Saturday was the Region Seven Tour. This is a series of eightball pool tournaments open to amateur players in London, Surrey, Berkshire, Sussex, Kent and Hampshire and I’ve played on it for the last four years with a modest degree of success. One of the main drawbacks to me doing better at these events (apart from the fact that there are a lot of very good players on the Tour and I’m sometimes quite rubbish) is my liking for a bit of a drink.
Because much as I like to compete and play well I also view these events as a chance to let loose and that’s pretty much what I did on Saturday when I got dumped out in the second round and decided to play nineball and support my pals for the rest of the day. This resulted in an early Sunday morning return from the wilds of Chatham Pool Club in Kent via the East End of London thanks to a lift with a friendly Guyanan.
The missus discovered me on the sofa the next morning covered in a makeshift duvet of cushions and, after an hour tending the garden and kicking the hell out of my punchbag and the hangover out of my head, I pretty much stayed there for the rest of the day. The one benefit of this, though, was that I got to watch a lot of the Glastonbury Festival.
At one time I would quite happily have gone camping at these events and enjoyed the vibe and bravely ignored the lack of home comforts like the need to poo in carrier bags if you’re too far from the loos. But now attending one of these events would just scare me. Too many young people and too much time away from my own bed.

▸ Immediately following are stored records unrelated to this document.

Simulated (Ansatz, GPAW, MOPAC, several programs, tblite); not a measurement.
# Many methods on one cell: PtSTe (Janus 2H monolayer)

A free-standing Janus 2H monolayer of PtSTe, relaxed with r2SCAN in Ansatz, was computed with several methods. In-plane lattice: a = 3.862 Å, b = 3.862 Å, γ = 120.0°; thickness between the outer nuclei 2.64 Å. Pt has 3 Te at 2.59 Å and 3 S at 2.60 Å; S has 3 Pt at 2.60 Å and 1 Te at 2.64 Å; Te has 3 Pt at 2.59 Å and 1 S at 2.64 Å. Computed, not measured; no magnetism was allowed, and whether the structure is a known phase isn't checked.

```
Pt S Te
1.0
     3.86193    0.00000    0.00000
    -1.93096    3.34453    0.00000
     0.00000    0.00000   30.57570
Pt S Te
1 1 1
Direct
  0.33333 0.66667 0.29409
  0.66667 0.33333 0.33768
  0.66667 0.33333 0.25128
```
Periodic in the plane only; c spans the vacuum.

A friend of the family once tried to recommend camping to my good lady wife and she said it wasn’t for her. But reading between the lines what she was really saying was:
‘If you think for a moment that I am sleeping under canvas on an inflatable mattress in the wilds of nowheresville with a bunch of outdoor types and nut-munching hippies for neighbours then I’m afraid you’ve got another thing coming. It has to be four star, it has to have room service and it has to have a wide selection of basic amenities like pleasant restaurants, a theatre, a cinema and a swimming pool. In fact if it has none of those things then you can stick your tent pegs right up your...’
And these days I am inclined to agree. I’ll quite happily get the Glastonbury Festival experience from the telly these days. Or if not I’ll just get the boy to charge me £120, spray me in mud, not give me access to the toilets and sell me bowls of noodles for £10 a time while he puts Basement Jaxx on the CD player and waves the case around from the other end of the room so I can’t see the band.